Oil Retreats Again as Traders Take Stock of Ukraine Crisis, Iran
(Bloomberg) -- Oil headed for a weekly loss as investors weighed the crisis over Ukraine and the possibility that Iran’s nuclear deal may be revived.
West Texas Intermediate fell below $90 a barrel, extending Thursday’s 2% drop. The U.S. crude benchmark is on course for its first weekly decline this year, ending an eight-week run of gains.
After the U.S. ramped up warnings in recent days of a possible Russian attack on Ukraine, U.S. Secretary of State Antony Blinken and Russia Foreign Minister Sergei Lavrov have agreed to meet for talks next week. Moscow said it has no plans to attack its smaller neighbor.
Crude remains close to the highest since 2014 after a blistering rally underpinned by roaring demand, constrained supply, and declining inventories. The market’s pricing structure still points to robust demand for physical barrels, with traders willing to pay steep premiums for near-term supplies.
There’s mounting speculation Iran’s nuclear deal may be revived, potentially paving the way for the removal of U.S. sanctions on the nation’s crude exports. Earlier this week, Tehran’s top negotiator, Ali Bagheri Kani, tweeted that efforts to restore the deal are “closer than ever” to an agreement.

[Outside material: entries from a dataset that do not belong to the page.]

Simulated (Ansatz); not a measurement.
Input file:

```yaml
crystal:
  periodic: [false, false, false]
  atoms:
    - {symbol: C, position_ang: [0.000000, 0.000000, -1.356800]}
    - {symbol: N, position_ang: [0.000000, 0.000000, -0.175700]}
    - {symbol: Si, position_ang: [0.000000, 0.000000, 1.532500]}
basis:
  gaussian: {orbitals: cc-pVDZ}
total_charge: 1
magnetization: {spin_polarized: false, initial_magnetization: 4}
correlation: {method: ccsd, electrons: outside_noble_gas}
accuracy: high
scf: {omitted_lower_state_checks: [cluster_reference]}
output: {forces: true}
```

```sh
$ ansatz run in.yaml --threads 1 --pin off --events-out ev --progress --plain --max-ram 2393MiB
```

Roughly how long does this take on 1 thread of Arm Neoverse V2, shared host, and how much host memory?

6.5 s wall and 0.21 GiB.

“The Ukraine crisis is taking a back seat to the prospect of Iranian barrels flooding the market,” said Stephen Brennock, an analyst at brokerage PVM Oil Associates. “For all the talk of war and conflict, market players remain unconvinced. This is perhaps why the geopolitical risk premium is starting to wane.”
Issues surrounding Iran’s nuclear accord are set to be discussed at a key transatlantic security meeting in Munich this weekend. A lifting of sanctions on oil shipments from the Persian Gulf producer would be a later phase of the agreement, Reuters reported, citing a draft text and unidentified diplomats.